“Creativity, Progress, Political Correctness, Different Ways of Thinking About Progress, and the Goals of Conservative Muslims Reflected in the Paris Massacres on November 13, 2015” – by Gary S. Smolker

What Are the Truths About the Paris Massacre Last Week?

According to one of my friends, conservative Muslims are called strict Islamists by people who are either too afraid to call them what they are or too ignorant to know what conservative Muslims believe.

According to him, Conservative Muslims believe men and women should be separated, women should not perform in public, nor should women wear the kind of clothes the “Good Lovelies” wore during their performances at the concert I attended on November 14, 2015.

They believe women are inferior to men.

They strongly believe that women should not be independent.

Conservative Muslims do not believe in “affirmative action”, women’s rights, women liberation, etc. etc.

Conservative Muslims believe they are superior to all people who are not conservative Muslims.

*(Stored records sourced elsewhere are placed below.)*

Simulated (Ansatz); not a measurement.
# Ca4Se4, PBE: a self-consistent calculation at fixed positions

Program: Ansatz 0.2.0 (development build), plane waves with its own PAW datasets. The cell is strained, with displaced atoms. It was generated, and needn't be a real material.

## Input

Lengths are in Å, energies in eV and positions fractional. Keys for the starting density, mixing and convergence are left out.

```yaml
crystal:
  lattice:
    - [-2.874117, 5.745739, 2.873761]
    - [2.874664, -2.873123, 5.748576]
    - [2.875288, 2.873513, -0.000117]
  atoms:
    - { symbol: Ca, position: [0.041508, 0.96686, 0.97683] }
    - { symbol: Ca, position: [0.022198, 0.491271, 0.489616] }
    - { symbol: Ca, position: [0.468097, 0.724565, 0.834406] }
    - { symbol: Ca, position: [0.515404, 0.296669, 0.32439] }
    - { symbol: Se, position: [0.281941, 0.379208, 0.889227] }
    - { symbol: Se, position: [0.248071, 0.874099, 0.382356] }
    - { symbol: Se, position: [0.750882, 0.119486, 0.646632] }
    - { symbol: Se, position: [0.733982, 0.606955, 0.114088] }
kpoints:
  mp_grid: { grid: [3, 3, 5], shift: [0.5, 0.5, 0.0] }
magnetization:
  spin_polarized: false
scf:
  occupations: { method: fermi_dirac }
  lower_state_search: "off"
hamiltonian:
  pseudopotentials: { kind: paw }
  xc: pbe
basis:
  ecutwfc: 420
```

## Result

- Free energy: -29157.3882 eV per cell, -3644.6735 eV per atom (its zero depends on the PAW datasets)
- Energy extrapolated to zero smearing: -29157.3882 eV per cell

They believe they are superior to all people who wholeheartedly follow their interpretation of Sharia Law.

Conservative Muslims also believe that the harsh penalties and punishments set forth in the Koran are reasonable and should be followed

According to that friend, the reason the so-called Muslim/ISIS terrorists randomly shot people in the audience at the concert hall in Paris, tried to bomb the soccer stadium and randomly shot couples in Paris who were out for the night is that they consider it is their duty to rid the earth of people like the people who were in those places at those times.

They have NO tolerance for people who don’t behave in a POLITICALLY CORRECT WAY; they have no tolerance for people who don’t strictly follow their interpretation of rules set follow in the Koran; they have no tolerance for people who have a different interpretation of what the Koran commands people to do then they do.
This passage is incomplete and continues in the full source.